Adoption has life-long consequences and that is true whether the adoption is open or closed. Evaluating your options of adoption or raising your child ("parenting") is the most important decision you will ever make in your life. This is one decision that should never be rushed. As you consider your options, remember that your circumstances will change. You probably will not always be single, not always be poor. Your parents anger will probably diminish when they see their grandbaby.

If you decide to keep your baby then you can still relinquish your parental rights later, but if you decide to relinquish your baby and then change your mind, you would have a big legal battle and still probably would not get her back.

Closed Adoption

Adoption agencies may say that the mother will experience a "brief mourning period". They will not tell you what it might be like for a mother 20 or 30 years later when she has missed out on every moment she might have had with her child. By that time, a mother will surely realize that her friends kept their babies and accepted the help of their parents and often had the support and assistance of the baby's father as well. It is so heartbreaking when mothers who have been so "brave" all along finally break down. Worst of all, few friends or family members expect this intense delayed grieving and the mother may find herself completely stricken with no one to turn to for support.

Open Adoption

Again, adoption agencies will make it out that this is no big deal. But for you, it is a very big deal. They may say you are only a "birthmother" but the truth is that you are your baby's mother. What will it be like waiting for the people who adopted her to send you one letter a year - with the obligatory letter to "the birthmother" getting sent later and later each year? How will you feel about getting outdated pictures that are not even in focus? How will you feel when they decide to cut you off completely?
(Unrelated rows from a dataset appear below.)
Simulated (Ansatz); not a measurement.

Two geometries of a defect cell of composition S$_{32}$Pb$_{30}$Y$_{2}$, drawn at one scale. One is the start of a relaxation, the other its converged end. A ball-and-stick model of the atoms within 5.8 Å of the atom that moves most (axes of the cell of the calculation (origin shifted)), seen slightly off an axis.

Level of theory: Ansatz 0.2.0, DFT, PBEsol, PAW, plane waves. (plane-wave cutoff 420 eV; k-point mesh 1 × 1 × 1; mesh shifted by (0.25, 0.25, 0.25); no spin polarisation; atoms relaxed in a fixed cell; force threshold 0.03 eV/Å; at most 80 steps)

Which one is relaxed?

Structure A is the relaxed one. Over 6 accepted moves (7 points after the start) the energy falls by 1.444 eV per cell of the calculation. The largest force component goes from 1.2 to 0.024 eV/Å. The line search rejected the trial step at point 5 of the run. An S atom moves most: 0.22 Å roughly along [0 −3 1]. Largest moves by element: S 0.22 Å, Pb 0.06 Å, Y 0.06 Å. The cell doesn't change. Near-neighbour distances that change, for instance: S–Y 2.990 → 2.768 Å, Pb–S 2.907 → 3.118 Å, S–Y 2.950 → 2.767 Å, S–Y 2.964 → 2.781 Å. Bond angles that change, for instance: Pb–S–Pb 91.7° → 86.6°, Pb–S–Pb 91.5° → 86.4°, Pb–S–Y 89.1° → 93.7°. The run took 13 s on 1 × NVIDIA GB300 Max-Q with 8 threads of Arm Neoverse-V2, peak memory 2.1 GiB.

They may make all kinds of promises to you, but the truth is that the people adopting don't want you. The people adopting want your baby. In fact, your presence will most likely be a threat to them, especially if they are infertile and unable to have a baby of their own.

Parenting Options

Adoption agencies say that moms and dads have the "option to parent". The truth is that the moms and dads ARE the parents and they do not need to "choose to parent". Moms usually get help and keep their children but they do have the option to surrender their parental rights. If the mother surrenders her parental rights, the dads parental rights are often by-passed completely. The agencies and adoption attorneys know the law and how to get around it. They focus on their real clients, the people who are waiting (with money) to obtain a healthy baby for adoption. From the perspective of the people adopting children, one baby is essentially the same as another. From your perspective, your baby is special - she is you own daughter or he is your own son..

Adoption is for Orphans

Adoption is - or should be - a way of helping children who have no one to care for them. Sadly, today adoption has become a way of supplying people who are infertile, gay, or "just don't want to be bothered with a pregnancy" with babies. That means that children who are not real orphans are being turned into orphans on paper so people can use them for their own purposes.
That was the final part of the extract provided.